British newspaper hallucinates about Latvian penis

Take note – story published 6 years ago

The use of a question as a headline is usually an indicator that the writer lacks the courage of their conviction, and that appears to be the case in a report in the UK press about the possible presence of a phantom penis on stage during Latvia's Eurovision song contest rehearsal.

With a mindset more suggestive of Erosvision than Eurovision, the Metro daily, and more specifically bylined writer Benny Royston asks the question literally no-one else would have thought of asking, and even if they had, would probably think of it as a cause to seek urgent Freudian analysis:

"Did Latvia just use a penis in their Eurovision Song Contest rehearsal?"

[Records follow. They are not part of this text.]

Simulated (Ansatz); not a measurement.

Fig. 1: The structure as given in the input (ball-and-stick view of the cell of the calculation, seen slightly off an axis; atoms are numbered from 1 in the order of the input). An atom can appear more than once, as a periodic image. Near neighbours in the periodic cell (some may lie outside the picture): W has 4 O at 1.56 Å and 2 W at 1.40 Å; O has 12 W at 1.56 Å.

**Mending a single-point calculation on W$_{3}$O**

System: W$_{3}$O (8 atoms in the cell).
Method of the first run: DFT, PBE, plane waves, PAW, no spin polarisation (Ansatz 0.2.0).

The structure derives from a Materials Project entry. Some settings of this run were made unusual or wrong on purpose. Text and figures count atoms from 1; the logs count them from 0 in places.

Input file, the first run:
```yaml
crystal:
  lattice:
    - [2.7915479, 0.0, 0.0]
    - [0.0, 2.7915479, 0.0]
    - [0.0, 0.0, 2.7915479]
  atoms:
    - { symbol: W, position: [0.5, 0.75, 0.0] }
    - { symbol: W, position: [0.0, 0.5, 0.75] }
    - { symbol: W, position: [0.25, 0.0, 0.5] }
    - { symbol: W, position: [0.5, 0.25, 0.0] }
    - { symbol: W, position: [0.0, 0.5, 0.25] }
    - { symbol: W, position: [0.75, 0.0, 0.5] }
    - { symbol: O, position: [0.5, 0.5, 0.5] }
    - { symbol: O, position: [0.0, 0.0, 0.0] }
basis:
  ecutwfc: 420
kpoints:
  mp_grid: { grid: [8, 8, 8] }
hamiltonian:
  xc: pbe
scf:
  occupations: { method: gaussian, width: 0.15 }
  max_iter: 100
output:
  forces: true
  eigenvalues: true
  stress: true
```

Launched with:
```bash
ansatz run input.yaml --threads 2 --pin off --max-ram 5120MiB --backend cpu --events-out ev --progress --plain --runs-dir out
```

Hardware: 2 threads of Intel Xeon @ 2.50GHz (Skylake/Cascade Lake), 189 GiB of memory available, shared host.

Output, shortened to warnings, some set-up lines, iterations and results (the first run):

We shall skip over the use of the singular 'Latvia' as a collective noun and concentrate on answering this Metro sexual question.

The answer is "No". Hard though it might be to take, there was no Johnson on stage.

Though the band in question, Triana Park, does feature several members, none of them are reproductive organs. Not even the keyboard player.

However, it cannot be denied that the human mind is predisposed to form familiar pictures out of even the most arbitrary collisions of shapes and lines.

What is remarkable in this case history is that the reproductive organ was not only noticed, but that it was then examined in microscopic detail, quite possibly for hours, and yet still no conclusive answer could be provided to the baffling conundrum: "Did Latvia just use a penis in their Eurovision Song Contest rehearsal?"

Temporarily shaking off thoughts of male genitalia for a few moments, the Metro piece then does a fair analysis of Triana Park's song and chances in the Eurovision finals in Kyiv next week, albeit while exhibiting monomaniac repressive tendencies by inserting a few schlong-related puns along the way.

But then, falling prey again to the irresistible nature of the sexual urge that has enabled mankind's spread across the globe from unpromising prehistoric fumblings in Africa to the orgasmic achievements of modern technology which will soon see him thrusting into the cosmos to colonize other worlds, Metro returns to its phallocentric philosophizing by posing another question:

"So, was it a penis?"

More than 100 people have attempted to answer this question. If the poll results can be believed, at the time of writing nearly two thirds of Metro's readership admitted seeing dong.

Meanwhile, Brexit negotiations continue.